The auditorium at the state college was packed. I sat with my girlfriend in a front row seat off to the left of center stage. It was 1973, and I was excited. My poems were flowing with what I was sure was a never ending regularity. I was in love. I had just given my first public reading. What more natural thing to do than to go and hear Louis and Allen Ginsberg read?
We sat politely through the father’s reading. I’m sure that I don’t remember a line but I applauded. In retrospect, the old man must have felt a mixture of pride and embarrassment while the audience waited for him to finish do that they could hear his son. Louis had written regular verse for the now defunct Paterson Morning and Paterson Evening News. I remember thinking what kind of a poet wrote for a 3rd rate newspaper?
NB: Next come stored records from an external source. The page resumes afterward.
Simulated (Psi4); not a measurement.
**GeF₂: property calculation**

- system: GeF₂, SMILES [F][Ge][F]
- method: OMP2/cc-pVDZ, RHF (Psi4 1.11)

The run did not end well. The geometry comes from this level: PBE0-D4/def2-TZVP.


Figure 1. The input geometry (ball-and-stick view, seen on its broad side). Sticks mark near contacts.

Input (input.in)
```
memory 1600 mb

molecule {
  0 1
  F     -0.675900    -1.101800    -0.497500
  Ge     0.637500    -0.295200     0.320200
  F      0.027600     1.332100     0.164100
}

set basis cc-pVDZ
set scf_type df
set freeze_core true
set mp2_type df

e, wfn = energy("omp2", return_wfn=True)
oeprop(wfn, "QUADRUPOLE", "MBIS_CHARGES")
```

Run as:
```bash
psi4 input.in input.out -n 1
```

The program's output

The Dean of Humanities at Montclair State introduced Allen. The audience stood for the dark haired, paunchy, bespectacled man who said when he reached the microphone, “I wanted to come here to read because my brother attended this college for four years and never got laid.” We laughed hard as the flustered Dean tried to be gracious. We forever bookmarked Montclair State as a place where no one had sex.
His voice was an unearthly thing that came from inside of a different place from what we all have. My girlfriend took hold of my arm. He sang and roared and uncovered the beauty of words with elongated lines that were like enormous breaths of consciousness. He read Howl. He read from the collection of poems that was to become The Fall of America. He sang the songs of William Blake and accompanied himself on a strange looking squeeze box that he said was like the one that Blake had played. He stretched the possibilities of who we could be. He taught us that the war in the Middle East was a battle of the gods. He rode language through the air as if he were an enormous gliding bird floating on the dizzying currents of wind that soared through our canyon. When he was finished, we cheered.
There was a small crowd of people around him on the stage. He was packing his notebooks into a knapsack, slumped forward in a chair with a pile of poems scattered in front of him, a dark shag of hair covering his face. I stood in the center of the ring and spoke in my clearest voice, “I love the way that the language dances for you.” He parted his hair with his hands and looked at my lean body and smooth face. I felt the power of his eyes on me. Then he got up and folded me into his arms and kissed my mouth. He whispered into my ear, “You are a beautiful boy.”
My mind and body went into shock. I wanted to squeeze my girlfriend’s breasts and feel the rhythm of her hips beneath me. But a famous poet thought that I was beautiful and he must know. All I could say was “thank you.” I waited for him to say something else and I suppose he waited for me or dismissed me as one more well-wisher. I’ll never know.
His words were in my mind. The feeling of his inspiration in my heart, but also the feel of his lips were on my face. She teased me for the rest of the night but knew that I needed to expiate my pettiness with sex before I slept.